John Bailey: Fishing via Facebook tells only half of this new story
PUBLISHED: 13:05 20 February 2018 | UPDATED: 13:05 20 February 2018
Well, let the truth be out. I’ve been carried kicking and screaming into the 21st century, into the modern age of communication.
Thanks to a dear friend, I’m now close to completing my brand, shiny new social media platform which involves me in all manner of extraordinary enterprises such as Facebook, Twitter even and YouTube. Initially, I was baffled, now I’m only slightly puzzled and, I’ll admit it, to some degree, a tad excited. I’m not exactly tingling with anticipation, but I am forced to accept that social media does open up new avenues of communication that for years I had resolutely turned my back upon.
Already, even though my entry into this brave new world is only so recent, I’m beginning to appreciate the benefits. I’ve already made thousands of new friends, most of whom I have never even met. How comforting to be so popular. Even though my little ‘empire’ is only a few days old, I’ve picked up three or four guiding days from it, so there is a sort of financial gain as well. More importantly, I’m sure I will love the days out with these angling gents, so that is a huge and unexpected bonus.
Yes, I’m forced to admit that modern social media is good for so many things in angling and I’ve come to recognise that. Being able to share your triumphs almost instantly enhances that moment of supreme pleasure. It’s extraordinary that you can catch a good fish one second and the world knows about it the next minute. I also have a growing sense of community, of being a part of a likeminded circle of anglers that I never even knew existed. My WhatsApp gives me instant access to these new friends and also entry into angling niches that I was totally unaware of previously. I’m finding that I am privy to a treasure trove of information on tactics, rigs, baits and even new venues. It’s like whatever I want to know about anything in the sport, I only need ask.
So much of my time is spent on conservation issues and I am now finding that social media can speed up all my campaigns massively and almost instantly. Whatever I might have to say about cormorants, or otters, or the decline of roach, my words are spread to thousands no sooner than they are uttered. There is no doubt that social media has enabled the angling community to build up a far better grasp of what is important now and in the future. It’s a really strong force for mobilising opinion.

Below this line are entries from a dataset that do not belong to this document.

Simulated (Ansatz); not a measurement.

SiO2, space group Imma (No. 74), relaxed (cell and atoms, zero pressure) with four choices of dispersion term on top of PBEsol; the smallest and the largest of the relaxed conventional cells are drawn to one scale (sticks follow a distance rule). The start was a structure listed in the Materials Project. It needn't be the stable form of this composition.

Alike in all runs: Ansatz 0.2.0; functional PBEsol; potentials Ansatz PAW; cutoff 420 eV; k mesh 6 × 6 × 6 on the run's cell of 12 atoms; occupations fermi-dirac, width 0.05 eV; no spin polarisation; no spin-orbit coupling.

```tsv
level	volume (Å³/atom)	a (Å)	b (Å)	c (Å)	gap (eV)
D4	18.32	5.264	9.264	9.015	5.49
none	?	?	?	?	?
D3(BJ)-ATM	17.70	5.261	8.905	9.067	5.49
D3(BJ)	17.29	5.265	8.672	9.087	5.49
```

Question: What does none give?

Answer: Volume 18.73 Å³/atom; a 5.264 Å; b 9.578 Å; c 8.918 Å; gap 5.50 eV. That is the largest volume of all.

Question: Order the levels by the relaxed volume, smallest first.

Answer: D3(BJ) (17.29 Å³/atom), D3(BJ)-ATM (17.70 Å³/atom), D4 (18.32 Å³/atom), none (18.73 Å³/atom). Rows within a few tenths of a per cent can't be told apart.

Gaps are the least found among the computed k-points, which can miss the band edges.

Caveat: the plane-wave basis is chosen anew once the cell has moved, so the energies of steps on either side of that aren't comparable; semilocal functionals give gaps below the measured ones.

I’ve already mentioned the financial benefits to myself but, of course, social media has massively increased the ability of manufacturers to promote their products. It’s not a one-way street. Social media outlets now enable people to buy gear far more effectively. There is so much advice out there, so instantly on tap, an angler knows exactly what he or she might really need.
New ideas in angling can be spread so quickly now because of social media and I have benefited from that, too. I’ve already cottoned on to the use of circle rigs for pike dead baiting, for example, and the Ronnie Rig for big, suspicious carp. In the same vein, slightly left of centre angling disciplines have now received their full share of the spotlight because of social media. Lure fishing is a great example. For years, it’s been rather on the periphery of fishing but now, because of social media, it’s right there in the beating heart of it.
Perhaps best of all, fishing and social media go together when it comes to promoting the sport to kids. Social media is the vehicle of choice for anybody now over the age of six it seems. Social media is cool and many of the angling stars there are lads in their teens and early 20s. This is especially so when it comes to YouTube where so many of the angling stars are barely out of short pants. I’m not being patronising here in any way at all. Anything that gets kids out there, doing it, is fine by me.
So what’s not to like? First up, I’m becoming more wary of much of the so-called information that I’m reading on social media. A lot of it, I’m pretty sure from my own experience, is not altogether simply right! The point is, that in the past, when a book or an article were written, you knew that the author was tried and trusted and what he had to say was very generally built upon decades, probably, of experience. Not everything that you read in the old fishing books you could take as gospel but a lot more of it was more right than what we see on our screens today.
But most of all, I just wonder if social media dents that magic and the mystery of this extraordinary sport of ours? To some degree, angling is all about our own explorations and discoveries. This is what makes it perpetually exciting for me. And then, of course, there is the simple delight of getting out into nature, being as one with the aquatic environment. This is a very real satisfaction for very many of us and it can easily be disturbed by the constant pinging of a smartphone. There are times when you need to breathe, and breathe deeply to smell the roses along your angling pathway.